Brazil taking Tokyo 2020 seriously, selecting Prem stars Richarlison and Martinelli, as well as legend Dani Alves

NEARLY five years ago, some Brazilian sports fans were both thrilled and dismayed when Neymar slotted away the vital penalty and Brazil won the gold medal in the Olympic football tournament.

It was a special moment – Brazil completing their collection of titles, finally adding the one that they had been chasing for years, and doing it on home soil in the world famous Maracana stadium.

But there was also a fear that this would be the country’s overwhelming Olympic memory.

So many Brazilian athletes spend much of their time in anonymous toil, struggling for attention in a land whose sporting culture is absolutely dominated by football.

The Olympics – especially at home – could have been their moment. But along comes football and steals the show.


The football competition remains the main attraction of the Olympic games in Brazil, the event that draws the biggest audience.

Back in 2016 some thought that the obsession with Olympic football gold would weaken. Now that Brazil had finally won the top prize, the tournament would never be taken as seriously again.

But this does not seem to be the case. There have been big problems securing the release of all the players they wanted – since 2008 clubs are no longer obliged to release their players for the Olympics.

But even so, Brazil have taken a strong squad to Japan. It is an Under-23 tournament, where the squads can be bolstered with the addition of three over-age players.

Argentina would seem to be focusing mainly on player development. Their only over age player is Cadiz goalkeeper Jeremias Ledesma.

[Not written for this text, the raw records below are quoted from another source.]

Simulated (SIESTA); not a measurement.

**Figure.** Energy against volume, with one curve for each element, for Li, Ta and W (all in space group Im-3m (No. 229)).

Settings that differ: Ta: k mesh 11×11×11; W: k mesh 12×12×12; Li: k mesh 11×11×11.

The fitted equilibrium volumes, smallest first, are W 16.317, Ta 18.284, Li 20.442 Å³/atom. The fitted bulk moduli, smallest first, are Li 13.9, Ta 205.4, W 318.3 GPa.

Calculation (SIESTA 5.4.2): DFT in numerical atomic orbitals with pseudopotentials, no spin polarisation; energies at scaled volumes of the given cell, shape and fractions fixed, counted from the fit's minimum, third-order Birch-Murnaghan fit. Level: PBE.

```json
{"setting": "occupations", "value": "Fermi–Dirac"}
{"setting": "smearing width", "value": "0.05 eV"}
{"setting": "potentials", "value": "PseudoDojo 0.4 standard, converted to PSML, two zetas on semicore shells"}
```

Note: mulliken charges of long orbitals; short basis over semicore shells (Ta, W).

Brazil, meanwhile, take Everton’s Richarlison and Douglas Luiz of Aston Villa from the senior squad that recently played the Copa America.

And they also have the full quota of over-age players, with a goalkeeper (Santos), Sevilla centre back Diego Carlos – and legendary former Barcelona right back Daniel Alves.


Now 38, Alves still has hopes of playing next year’s World Cup. Injury forced him out of the Copa America, and so the Olympics is his consolation prize.

Now back at home playing his club football for Sao Paulo, it is perhaps extraordinary that he has been released for this competition.

Sao Paulo have their most important game of the year so far on Tuesday night.

They are away to Racing of Argentina in the knock out stages of the Copa Libertadores, South America’s Champions League, and they face a tough task after being held 1-1 at home in the first leg.

Why, then, have they agreed to be without their star player at such a decisive moment?

The answer almost certainly lies in the fact that they are well behind with his wages.


If the club were paying him on time they would have much more leverage in this situation. But with Sao Paulo in arrears, the player gets to do what he wants.

He trusts that his team-mates will do the business, and that a place in the quarter finals will be awaiting him on his return from the Far East.

And in the meantime, what he really wants to do is represent his country in the Olympic football tournament – and perhaps be the second Brazilian captain to lead the team to the gold medal.